I'm having a very amusing time of living on my own. The amusement derives largely from my own overwhelming incompetence when it comes to anything that might remotely be considered "domestic." A perfect example of this is right before I sat down to write this entry I decided to get a glass of water. I use a water filter for any kind of water that goes into my body. Although I trust the water treatment people in Wilmette, I grew a little suspect when I read their Annual Water Report:

At times, the quality of the raw lake water that enters the water plant is affected by the opening of the locks operated by the Metropolitan Water Reclamation District of Greater Chicago (MWRDGC), or from runoff from the use of fertilizers and herbicides on area lawns and golf courses.

The MWRDGC owns and controls a set of locks located in Wilmette Harbor that are occasionally opened during heavy rainfall events to release sewer overflow into the lake. These contaminants, however, do not affect the quality or the safety of the finished water that is delivered to consumers.

Anyway, I digress. When I was lifting up the water pitcher to pour the water, I realized too late that I had leaned an open box of linguini against it. In the process of trying to save the box of linguini, it spilled all over the floor along with the water. And I had just cleaned the floor this morning. The moral of the story is that I can't even pour a glass of water without some small disaster occurring.

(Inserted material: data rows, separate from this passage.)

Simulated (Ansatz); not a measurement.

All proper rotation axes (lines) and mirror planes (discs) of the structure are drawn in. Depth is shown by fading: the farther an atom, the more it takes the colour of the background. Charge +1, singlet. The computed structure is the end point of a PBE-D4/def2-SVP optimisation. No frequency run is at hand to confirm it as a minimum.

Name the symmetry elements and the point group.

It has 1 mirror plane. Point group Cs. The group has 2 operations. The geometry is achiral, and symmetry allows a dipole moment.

Although its followed my pathetic attempt at cooking bacon and eggs (the bacon looked like two thin strips of licorice), I do have a minor success to report. I made a meatloaf! All right, all right. I admit it's no triumph of culinary greatness but it's the most edible thing I've made to date. Also the oven did not send out billows of black smoke this time, which was really more exciting than the success of the meatloaf. The only complaint I have about the meatloaf is that it called for some brown sugar for some reason. I initially thought it would be nice, but in the end it just made it too sweet. And I also put in too much pepper. I'll figure out this spicing thing in the next decade, I'm sure.